Interior Secretary Mar Roxas said yesterday, government forces surrounding about 200 fighters from a Moro National Liberation Front rebel faction have started to advance and slowly retake rebel-held areas and clear roads in villages in the coastal outskirts of Zamboanga, a major port city.
Military spokesman Lt Col Ramon Zagala said the offensive was "calibrated" to protect a still-unspecified number of hostages still held by the rebels.
Troops have not resorted to heavy artillery fire, rockets or launched airstrikes to protect the hostages and civilians, officials said, adding that 47 of the 56 deaths were from the rebel ranks while four civilians were killed, along with two soldiers and three policemen.
Aside from the hostages, the rebels have reportedly detonated bombs to set dozens of houses on fire to slow the troops' advance.
In rebel-held Santa Catalina village, an AP photographer witnessed how troops advanced behind armoured carriers to retake a road stretch only to be stalled by rebel fire, clusters of burning houses and apparent hostages yelling, "Don't fire, don't fire."

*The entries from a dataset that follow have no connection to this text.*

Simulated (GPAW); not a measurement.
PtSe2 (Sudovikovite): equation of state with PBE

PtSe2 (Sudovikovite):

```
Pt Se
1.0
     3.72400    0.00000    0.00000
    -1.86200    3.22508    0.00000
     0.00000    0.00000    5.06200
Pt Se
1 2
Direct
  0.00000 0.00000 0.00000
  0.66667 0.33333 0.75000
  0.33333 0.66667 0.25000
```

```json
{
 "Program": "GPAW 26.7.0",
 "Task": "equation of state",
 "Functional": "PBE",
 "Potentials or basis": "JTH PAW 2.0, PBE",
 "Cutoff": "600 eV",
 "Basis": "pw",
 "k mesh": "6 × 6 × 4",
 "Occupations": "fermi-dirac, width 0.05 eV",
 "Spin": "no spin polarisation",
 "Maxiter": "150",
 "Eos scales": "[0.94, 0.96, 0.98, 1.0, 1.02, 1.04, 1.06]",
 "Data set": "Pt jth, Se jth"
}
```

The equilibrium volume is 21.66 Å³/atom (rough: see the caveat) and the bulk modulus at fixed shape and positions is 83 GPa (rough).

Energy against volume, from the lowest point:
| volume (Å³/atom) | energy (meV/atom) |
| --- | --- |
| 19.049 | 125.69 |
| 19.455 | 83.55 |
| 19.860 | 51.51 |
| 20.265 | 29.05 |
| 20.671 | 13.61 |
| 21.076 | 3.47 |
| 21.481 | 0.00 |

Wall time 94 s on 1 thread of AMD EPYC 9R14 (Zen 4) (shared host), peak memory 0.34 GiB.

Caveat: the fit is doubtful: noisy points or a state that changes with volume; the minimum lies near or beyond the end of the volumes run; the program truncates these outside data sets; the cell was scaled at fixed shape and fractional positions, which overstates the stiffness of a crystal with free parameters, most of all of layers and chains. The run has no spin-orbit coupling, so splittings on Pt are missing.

President Benigno Aquino III said more firefights were expected but assured more than 62,000 displaced villagers being sheltered at a sports complex in Zamboanga city that the rebels' capability to sow trouble has been degraded and the government was working to end the crisis soon.
Although the fighting had been contained in just three coastal villages by yesterday, Roxas said the danger to the trading city of nearly a million people remained serious and its international airport would have to remain closed, along with the main seaport.